Hydraulic radius of a complex shape I'm working on a project involving thermoacoustics, and one of the important parameters is known as the hydraulic radius. If you have a pipe with some odd geometry, the hydraulic radius is its cross-sectional area of flow (i.e.: of the area not occupied by the shape) divided by its wetted perimeter.
The project I'm working on uses a "stack" for a certain component of the piping system. This comprises a series of plates with some thickness t and spacing x that fit within a tube. One of the plates is bisected widthwise by a diameter of the tube. If the thickness, number of plates, and tube diameter are known, what is the hydraulic radius of this shape?

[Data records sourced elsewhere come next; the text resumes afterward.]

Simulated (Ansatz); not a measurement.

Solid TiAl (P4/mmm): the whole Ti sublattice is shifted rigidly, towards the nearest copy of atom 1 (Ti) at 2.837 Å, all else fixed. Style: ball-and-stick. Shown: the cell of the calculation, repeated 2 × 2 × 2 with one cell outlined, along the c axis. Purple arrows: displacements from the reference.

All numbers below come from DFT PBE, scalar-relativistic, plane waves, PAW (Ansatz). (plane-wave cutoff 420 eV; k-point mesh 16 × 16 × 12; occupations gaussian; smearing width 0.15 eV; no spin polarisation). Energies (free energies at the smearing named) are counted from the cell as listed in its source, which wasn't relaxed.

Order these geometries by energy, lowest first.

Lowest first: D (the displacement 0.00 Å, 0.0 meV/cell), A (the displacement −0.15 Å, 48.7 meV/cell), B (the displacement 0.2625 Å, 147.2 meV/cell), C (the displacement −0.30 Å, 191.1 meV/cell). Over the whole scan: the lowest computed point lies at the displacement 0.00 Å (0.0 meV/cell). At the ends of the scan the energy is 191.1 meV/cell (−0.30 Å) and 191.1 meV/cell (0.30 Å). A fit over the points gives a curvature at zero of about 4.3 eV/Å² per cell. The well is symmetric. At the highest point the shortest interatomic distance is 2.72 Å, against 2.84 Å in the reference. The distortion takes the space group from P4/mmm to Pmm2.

The white area inside the red circle is the cross-sectional flow area
The perimeter of that white area is the wetted perimeter
The ratio of these two values is the value in question
 A: If a given region has a low point of y, then the angle formed between the lower-left and upper-left of the region and the downward line are $\theta_1$ and $\theta_2$ respectively.

$Perimeter(ABCD)$ is $|\overline{AD}| + |\overline{BC}| + Len(AB) + Len(CD)$
$$ \begin{align}
|\overline{AD}| = & 2R \sin(\theta_1) \\
|\overline{BC}| = & 2R \sin(\theta_2) \\
Len(AB) = & \frac{\theta_2 - \theta_1}{2\pi} \cdot 2\pi R = R(\theta_2 - \theta_1)\\
Len(BC) = &  R(\theta_2 - \theta_1)\\
\end{align}
$$
Hence, $Perimeter(ABCD) = 2R[\sin(\theta_1)+\sin(\theta_2)+\theta_2-\theta_1 ]$
$Area(ABCD)$ can be computed as $Area(OBMC) - Area(OAMD)$.
Given $y_1=|\overline{ME}|$ for arbitrary $y_1$, and your $t = |\overline{EF}|, y_2=y_1+t$:
$$ \begin{align}
& Area(OAMD) = \pi R^2 \frac{\theta_1}{\pi} = \theta_1 R^2 \\
& Area(OAED) = R^2\sin(\theta_1)\cos(\theta_1)\\
& \implies Area(AEDM) = R^2[ \theta_1 - \sin(\theta_1)\cos(\theta_1)] \\
\end{align}
$$
So the area of the region is the difference of the two:
$$ Area(ABCD) = Area(BCM) - Area(ADM) = \\
R^2[( \theta_2 - \sin(\theta_2)\cos(\theta_2) ) - 
( \theta_1 - \sin(\theta_1)\cos(\theta_1) ) ]
$$
$\theta_1$ can be calculated as: $$\theta_1 = \cos^{-1}\left(\frac{R-y}{R}\right), y=|\overline{ME}| $$
Note: this is just the area and perimeter for one of the white areas.  I don't know if it's valid to combine all of the regions for hydraulic radius.
A: One reasonable approximation would be assuming that every white rectangle has some width $w_i$ and height $x$. So your hydraulic radius, according to your description, should be computed as
$$\frac{\text{area}}{\text{perimeter}} =
\frac{\sum_i w_i x}{\sum_i 2w_i + 2x} \approx
\frac{x\sum_i w_i}{2\sum_i w_i} =
\frac x2$$
This approximation works if


*

*The number of plates is sufficiently high, so that the rectangle approximation is sound

*The special cases at the ends of the sequence, where shapes differ even further from the rectangular case, can be ignored as well

*You have $x\ll w_i$ so that you can ignore the short sides of the rectangles


If this is not enough, then I fear you'll have to do actual computations for all the dimensions involved. I doubt you'll end up with a simple decription without such approximations.